In full disclosure, I must admit to a slight bias in liking the book. A few years ago a professor at UC Irvine called a paper of mine on the economic impact of forced migration to be of little interest, since the scientific question should really be the sign of the effect (that is, if the effect is different from zero, and in what direction), and clearly we all can guess that forced migration is bad. I immediately disagreed that sign is all that matters, though I had no developed argument to stand on. I ignored his opinion and went ahead with the project. I am glad to now find in Ziliak and McCloskey not only common supporters in believing that size of effect matters, but that only looking at sign is in fact not scientific. To quote Ziliak and McCloskey: “real science depends on size, on magnitude”.
The main problem the book addresses is the tendency of researchers to only look at the statistical significance of their coefficients, and then leave the question at that. Statistical significance is not the same as real world significance, but is instead a measure of the precision of the estimation. The authors give a wonderful example, summarized by Times Higher Education:
Suppose we have two diet pills, and you want to lose 5lb. One pill promises you that you'll lose 20lb, give or take 14, while the other promises that you'll lose 5lb, give or take 0.5lb. While it's true that the first pill's outcomes are more erratic, they are also more effective. You would take the second pill only if you wanted your weight loss to deviate as little as possible from exactly 5lb.One pill then gives a big, though varied, effect, while the other offers precision, with a much smaller effect. Since our original desire was to lose weight, we should actually prefer the one with the larger effect, but the now standard non-Bayesian statistical test, the “p-value”, in fact has us prefer the more precise pill. The size of effect matters, not just (or in this case, not at all) it’s precision.
Perhaps some people think about weight loss this way. If so, they happily conflate statistical and policy significance. However, that is probably not how most researchers, or their clients, think about the matter. They are seeking effectiveness - what the authors call "oomph" - but they are settling instead for mere precision under the guise of "statistical significance".
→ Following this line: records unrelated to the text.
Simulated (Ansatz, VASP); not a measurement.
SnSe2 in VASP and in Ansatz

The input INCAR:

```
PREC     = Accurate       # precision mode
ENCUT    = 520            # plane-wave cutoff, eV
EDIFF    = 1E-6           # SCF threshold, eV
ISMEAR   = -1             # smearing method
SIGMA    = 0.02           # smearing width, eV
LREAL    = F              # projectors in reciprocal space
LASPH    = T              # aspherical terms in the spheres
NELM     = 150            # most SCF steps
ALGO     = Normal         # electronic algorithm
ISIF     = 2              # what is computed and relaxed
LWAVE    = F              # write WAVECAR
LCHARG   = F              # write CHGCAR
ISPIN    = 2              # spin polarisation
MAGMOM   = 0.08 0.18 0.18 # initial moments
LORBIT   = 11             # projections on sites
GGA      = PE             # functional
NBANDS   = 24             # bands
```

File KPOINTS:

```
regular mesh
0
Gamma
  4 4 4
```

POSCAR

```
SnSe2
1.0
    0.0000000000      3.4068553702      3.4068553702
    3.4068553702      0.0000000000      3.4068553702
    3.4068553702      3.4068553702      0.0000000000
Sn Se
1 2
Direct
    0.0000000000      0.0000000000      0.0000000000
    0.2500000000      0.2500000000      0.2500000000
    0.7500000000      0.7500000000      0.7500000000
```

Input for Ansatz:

While the p-value does not actually give us a probability of our estimate being correct, it is commonly used like it does. But even under this incorrect interpretation, we are wrong to focus on it alone. If an astronomer says there is a 60% chance an asteroid is going to hit the planet and wipe out the human race, do we ignore him since he is not 90% or 95% certain? Definitely not. Why? Because the size of the effect (wiping out the human race) is too big to ignore. The same goes with global warming and the effect of Vioxx on heart attacks (also well discussed by Ziliak and McCloskey).
So the question is: what is the solution to using p-values? To those of us not interested in converting to the Bayesian methodology (I personally see little reason to add the complexity: if the errors have a normal distribution, the OLS estimate is the same as the maximum likelihood estimate, which is the same as a Bayesian estimate with a completely diffuse prior, which is a reasonable prior for most issues) there is an answer, which, while simple sounding, is not normally followed by researchers in practice: don’t rely simply on one blind test. Specifically, citing comments by Kenneth Rothman on page 165, researchers should instead focus on “measurement and interpretation of size of effects, confidence intervals, and examination of power functions with respect to effect size”.
So, don’t ignore the meteor just because it’s at a 12% rather than a 10% or 5% statistical significance, and use a range of values to better understand what the effect likely is and if that effect is truly of interest to us. In general, researchers need to be more careful about ensuring results are interpretable, and not just empty sign tests that give no clue to whether we should care about the effect.
The problem of power mentioned in the quote is more technical, but it’s basically a problem of excessive skepticism. When sample sizes are small, error estimations can be very noisy, and so a coefficient may be rejected as not statistically significant only because we don’t have the statistical power to isolate the effect. For instance, this was a problem for trials of the effect of Vioxx on heart attacks, which had a small number of trial participants, and the percentage occurance was quite small (though very important to those taking the drug). Rejecting the effect may in itself be a serious mistake.
Overall, I think this is an important book. The ideas in it definitely aren't new, they've just never been so well argued.
A final note: despite the general quality of the technical discussion, the authors end the book with an almost personal attack against Ronald Fisher, who used the work of William “Student” Gosset to develop the now standard idolatry of the p-value. I would have enjoyed the book even more if I had skipped chapters 20-22. Ziliak and McCloskey must surely be glad the dead can’t sue for libel.